Even before I can speak of globalization, a more vivid example springs to mind. The term "fascism". Most people, reasonably educated, have a rough idea of what it implies, that is, they have a concept image of that term. Something like authorotarianism, cruel and despotic rule, less freedom, etc. But fascism, like all concepts, have a precise definition. The international community has agreed to mean something very specific by fascism, which is not just authorotarianism, but a special case of it. Fascism is defined as not only authorotarian rule, but one that involves a marriage of the rich businesses with the government, leading to a state of media control of people's minds which are above all injected with quite rabid national pride. Note the words : "marriage of the rich businesses with the government". If any government does not meet all the requirements of a fascist state, then it is not. Meaning Stalin was not a fascist, since there were no private and free businesses in USSR. He was an authorotarian, though. The USA is close to a fascist state, as indeed was Germany more than 50 years ago. Only remember, it is the definition each time.

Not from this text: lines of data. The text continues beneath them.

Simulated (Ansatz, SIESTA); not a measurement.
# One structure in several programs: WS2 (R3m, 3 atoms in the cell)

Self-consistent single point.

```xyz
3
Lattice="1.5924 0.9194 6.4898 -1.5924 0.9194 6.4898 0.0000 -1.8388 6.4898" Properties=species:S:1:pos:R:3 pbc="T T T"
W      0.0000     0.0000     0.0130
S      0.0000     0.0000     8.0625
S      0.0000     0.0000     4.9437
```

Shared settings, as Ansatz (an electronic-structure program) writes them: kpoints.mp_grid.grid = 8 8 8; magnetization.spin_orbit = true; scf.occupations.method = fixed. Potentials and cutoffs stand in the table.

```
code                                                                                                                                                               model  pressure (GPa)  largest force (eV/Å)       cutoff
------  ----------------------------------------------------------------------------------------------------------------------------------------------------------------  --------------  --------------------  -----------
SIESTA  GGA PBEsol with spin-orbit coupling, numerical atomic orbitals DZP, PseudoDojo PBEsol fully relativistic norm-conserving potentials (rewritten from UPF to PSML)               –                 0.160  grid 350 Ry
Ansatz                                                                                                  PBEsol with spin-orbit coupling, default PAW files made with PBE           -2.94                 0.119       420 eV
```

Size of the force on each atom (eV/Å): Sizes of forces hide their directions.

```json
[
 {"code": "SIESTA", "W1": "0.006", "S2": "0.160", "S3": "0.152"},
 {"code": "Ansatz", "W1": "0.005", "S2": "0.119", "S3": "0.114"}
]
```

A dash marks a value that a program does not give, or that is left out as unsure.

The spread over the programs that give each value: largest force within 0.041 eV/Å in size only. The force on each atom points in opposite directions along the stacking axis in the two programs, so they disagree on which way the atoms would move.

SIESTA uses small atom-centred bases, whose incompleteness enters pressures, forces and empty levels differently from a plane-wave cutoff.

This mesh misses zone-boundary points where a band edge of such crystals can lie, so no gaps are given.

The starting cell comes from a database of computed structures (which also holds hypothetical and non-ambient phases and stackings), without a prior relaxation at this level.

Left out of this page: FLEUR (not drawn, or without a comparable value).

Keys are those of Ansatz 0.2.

So what is globalisation? Globalization is defined as that feature of capitalism where trade is not government regulated. Again, a definition you see; there is nothing wrong or right about it, only it's what it is. Also, and this is important, what follows from the definition is not a part of it. Meaning, globalization can mean starvation and eventual death to many people, but that is just the concequence, not a part of the definition of what it is. And this is where people go wrong, for when they see something with a harmful (or healthy) consequence, they bring that into their concept image of the term too. Globalization only means free trade, that is, goods, jobs, people, wealth etc ought to be free to move from one nation to another, without any intervention from the concerned governments. Now whether this is bad or good, is for us to see. Sometimes it can be good, sometimes it may not be. But what we were talking about in the previous comments was not globalisation at all.

Note the words in the definition : "no government intervention of the concerned states". The United States does intervene when it comes to goods flowing into her. Even though she is quite liberal when it comes to goods flowing out of her into other nations, she sets a different standard when it comes to the other way around. This is not globalisation, and therefore, as globalisation is one natural extension of capitalism, not capitalism too. This is, well because America is doing it the most, Americanization. It would have been globalization had there been no interference at all (not even state ensured quality control!). Or let me be more descriptive, this is deliberately cherry picking those parts of capitalism that suit you, and leaving out those that do not. Well you can do that, but in that case, don't call yourself a capitalist.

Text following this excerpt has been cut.